On Friday afternoon, our Galil village's internet link was down so we went out to our storage container. There, we ran into Ellie, the son of a good friend, home on Succot leave from the IDF. His unit alternates between Mount Harmon and the Gaza Border. For the last several months, he's been in Gaza.
"Rabbi, the situation is deteriorating rapidly," he told me. "Hamas operatives routinely sneak the fence, unarmed, jump up, and take digital pictures with the flash on to see if we will fire on them. They do the same thing at the gates. It is clear they are testing our reaction time. Our spotters see 'em coming and give us a heads up. But, the time is coming when they won't be using digital cameras. The Big Fight is coming. We can feel it."
As he continued his narrative of challenges, feints, and taunts from over the border fence, I could not help but recall the classic 1965 film, Dead Birds, written by Peter Matthiessen with cinematography by Eliot Elisofon. The film, about the Dani Tribe in the New Guinea Highlands, shows how the entire social structure of the region centers on Ritual Warfare. There are incredible scenes of the Frontier where two tribes meet with their spears to test each side's mettle; scenes where one group of warriors will charge into the no-man's land to draw an enemy into the zone.
In a series of books, the American anthopologist, Marvin Harris, challenged the notion of "ritual warfare" arguing that there was nothing ritual about it. What the film Dead Birds had captured was the beginning of tribal war that later swept the Highlands. Harris argued that the early stages of the intertribal war appeared as a series of border incidents and skirmishes; but, these acts were a signal that the cycle of warfare in the region was beginning anew.
When we got back to our caravan, the internet was back up. The big story on all Israeli MSM websites was the riots gripping Akko. It seems that the border skirmishes have been heating up. On the night of Yom Kippur, the Jewish and Arab quarters of the city erupted in violence. As Debka.com explains:
The ancient town of some 60,000 souls (of which one-third are Arabs) on Israel’s Mediterranean coast north of Haifa had settled down Wednesday night to pray and fast on the Jewish Day of Atonement, on which vehicular traffic customarily stops all over Israel, when a car driven by an Arab resident hurtled at high speed down a mostly-Jewish street on the eastern side of the town.
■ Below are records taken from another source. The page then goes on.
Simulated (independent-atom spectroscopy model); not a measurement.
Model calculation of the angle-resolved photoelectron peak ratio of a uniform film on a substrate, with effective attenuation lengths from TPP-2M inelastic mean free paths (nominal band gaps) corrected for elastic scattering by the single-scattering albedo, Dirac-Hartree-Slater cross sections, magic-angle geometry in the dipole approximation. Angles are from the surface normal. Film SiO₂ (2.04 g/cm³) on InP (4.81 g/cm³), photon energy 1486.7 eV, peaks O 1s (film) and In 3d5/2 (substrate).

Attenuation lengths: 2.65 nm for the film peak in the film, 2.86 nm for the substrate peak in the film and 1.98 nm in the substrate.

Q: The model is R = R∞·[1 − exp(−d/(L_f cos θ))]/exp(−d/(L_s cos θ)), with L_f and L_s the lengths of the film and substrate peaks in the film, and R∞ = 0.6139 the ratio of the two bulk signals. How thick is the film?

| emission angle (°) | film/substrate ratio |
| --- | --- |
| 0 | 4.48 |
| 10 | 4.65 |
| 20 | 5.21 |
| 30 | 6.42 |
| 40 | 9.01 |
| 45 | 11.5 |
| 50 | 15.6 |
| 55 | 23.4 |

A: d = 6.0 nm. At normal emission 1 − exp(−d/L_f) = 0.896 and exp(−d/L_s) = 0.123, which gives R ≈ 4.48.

Witnesses reported that pedestrians fled in panic from its path. The driver refused requests to turn down his blaring radio, whereupon a group of Jewish youths smashed his car windows. He parked, ran into one of the houses and pelted the crowd outside with household objects and curses.
Fifteen minutes later, four more cars drove up packed with Arab youths. They careened around the predominantly Jewish neighborhood shouting “Allah is Great” and “Death to the Jews.” Meanwhile hundreds of young Arabs swarmed through Acre’s main thoroughfare, Ben-Ami Street, smashing and looting hundreds of Jewish shops. They overturned parked cars and knocked over traffic lights, Hebrew signboards and fences.
The police failed to intervene. In fact only half a dozen cops were on duty, none officers and none Jewish. Reinforcements were on hand Thursday night with tear gas and water cannon to break up fights between Jewish and Arab youths. Two Arab-owned apartments were torched Friday night. The occupants were safely evacuated in time.
After Yom Kippur was over, Thursday night, the police commissioner Dudi Cohen, ordered roadblocks set up to divide the mostly Jewish eastern side from the Arab western districts of the town (a UNESCO-designated World Heritage Site for its rare antiquities)in the same way as he dismissed the earlier bulldozer attacks in Jerusalem as the work of lone individuals.
At the same time, the forces of law and order tensely awaited the Friday sermons at the mosques and went on alert nationwide, both actions implicitly belying his message that the incident was “local” and Jews were equally at fault for causing it.
But the message was quickly interpreted by Arab lawbreakers as meaning they had a good chance of going scot free, which is a sure guarantee that the outbreaks will spread and “Itbakh al Yahud” – heard in the Hebron pogroms of 1929 and again in 1947 – will again ring out in the Israeli streets of 2008.
However, as of this evening, the riots have resumed despite a large force of mobilized police trying to separate the two factions. As
YnetNews.com reports,
The series of violent riots that erupted on Yom Kippur evening in Akko resumed on Saturday evening for the fourth consecutive day. As night fell the clashes between the city's Jewish and Arab residents erupted once more, with both sides hurling rocks towards the others' homes and businesses. Three people were lightly wounded. Police have thus far arrested 10 rioters.
Officially, this is an isolated incident; however, the feint and challenge behaviors that Ellie described
were elsewhere.
The IDF arrested two Palestinians on Saturday night who tried infiltrating the West Bank settlement of Mount Bracha.
During the afternoon, a group of Palestinians arrived in order to pick olives in the orchard adjacent to the settlement. Three Palestinians left the group and approached the settlement fence and allegedly tried infiltrating the place. IDF forces identified, chased and arrested them. Two of the suspects were taken in for interrogation. (Efrat Weiss)
The fact is that tensions are increasing along the Arab Israeli seam. An increasing number of "unrelated incidents" of a "ritual warfare" nature have become commonplace as the internal political situation inside Israel continues and the US election campaigns turn domestic with little apparent attention on the Middle East.
How the US election will affect the simmering ritual warfare situation is hard to say but many of my Ephrat and Galil neighbors, when they are not grousing about the financial crisis, which the Islamists say is a sign from God of America's arrogance, are not very hopeful.
Right now, through out the Jewish world, the period between Yom Kippur and Succot is a special time used to prepare for the upcoming Holy Days of the Feast of Tabernacles. This year, there will be special observances in Jerusalem. It is a time of "in-gathering" indeed. It is hard to see if these skirmishes will go beyond the usual unrelated incidents or not. We shall have to keep a weather eye.